These were the songs sung by Jeff Warner in the show:

LONG TIME TRAVELLING An American gospel song well-known in both white and black churches, it first appears in print in 1844. This version comes from North Carolina mountain singer Frank Proffitt.

HARD TIMES COME AGAIN NO MORE Written in 1854 by America's greatest song writer of the 19th century, Stephen Collins Foster (1826-1864). He composed more than 200 songs including Beautiful Dreamer, Old Folks at Home (Swanee River) and Oh Susanna.

SHALLOW BROWN is a 'shanty' or work song, used to help 19th century sailors with their heaving and hauling tasks. Most shanties are of African-American origin, this one from the Caribbean.

POOR WAYFARING PILGRIM was widely sung in the American south, dating back to the 18th century. The field recording is of Linzy Hicks and family, Beech Mountain, North Carolina, 1966, recorded by Anne and Frank Warner.

LOWLANDS A shanty, possibly drawn from an Anglo-Scots ballad. This version concerns a lover drowned in a seafaring region - the Lowlands -which maybe off Holland, Virginia, Australia or the Caribbean.

SING FARE YOU WELL Another shanty, this one sung to song-collector Cecil Sharp in 1915 by John 'Shanty-Jack' Short (1839-1933) of Watchet, Somerset. John was a shanty-man aboard 19th century American sailing ships.

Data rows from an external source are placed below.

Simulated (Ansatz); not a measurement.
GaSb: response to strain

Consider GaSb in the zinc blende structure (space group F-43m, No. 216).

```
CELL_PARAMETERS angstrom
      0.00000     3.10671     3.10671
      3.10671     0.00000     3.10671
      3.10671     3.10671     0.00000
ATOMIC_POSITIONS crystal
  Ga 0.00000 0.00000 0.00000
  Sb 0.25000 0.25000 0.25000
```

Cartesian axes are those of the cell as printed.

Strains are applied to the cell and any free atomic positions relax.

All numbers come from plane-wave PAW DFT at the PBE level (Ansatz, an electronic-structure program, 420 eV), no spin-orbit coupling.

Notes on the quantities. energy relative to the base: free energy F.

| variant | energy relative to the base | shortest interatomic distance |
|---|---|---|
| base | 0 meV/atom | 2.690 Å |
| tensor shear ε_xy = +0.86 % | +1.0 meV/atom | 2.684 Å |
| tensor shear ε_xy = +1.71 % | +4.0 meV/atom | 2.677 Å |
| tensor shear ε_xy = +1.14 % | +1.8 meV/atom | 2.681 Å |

SWEET BY AND BY A popular American gospel song, written in 1868 by S. Filmore Bennett and Joseph P. Webster. The field recording is of Frank Proffitt, Watauga County, North Carolina, 1940 by Anne and Frank Warner.

AWAY IDAHO Attributed to Frank French in 1864, about one of many gold rushes in the American west - and about human hope and determination to find a better life.

AN INVITATION TO NORTH AMERICA The words come from an 18th century broadside found at the Library of Congress. The tune Lillibulero dates back to at least the English Civil War.

BETTER HOME Gospel song, probably early twentieth century.

BONNIE JAMES CAMPBELL An ancient Scots ballad said to be about the 1594 Battle of Glenlivet. The field recording is of Frank Proffitt, Watauga County, NC, recorded by Anne and Frank Warner in 1960.

BY THE HUSH Also known as Paddy's Lamentation, it was collected by Edith Fowke in 1957 from logger O. J. Abbott in Ontario, Canada. Irish-Americans contributed much to the Union victory over the Confederacy in the American Civil War.

SWEET SUNNY SOUTH A mid-19th century song, probably out of American minstrelsy, that speaks to the memory of home and longing to return.

LONESOME VALLEY An early 20th century gospel song coming from both the Anglo and African-American communities. It was recorded by the famed Carter Family in 1930—and many times since.

THE PEOPLE IN STORIES:

PETER WILLIAMSON from Aberdeen
OLAUDAH EQUIANO from Essaka
SOPHIE CLIFTON & OLIVE KING from Brighton
ISLANDERS from South Uist and Benbecula
HASHEM ALSOUKI from Haran al-Awamid

Matthew is a superb storyteller. The PA could have been a little louder, as there was slight noise spill from a concert in the other hall. Last performance is this evening at The Place in Bedford.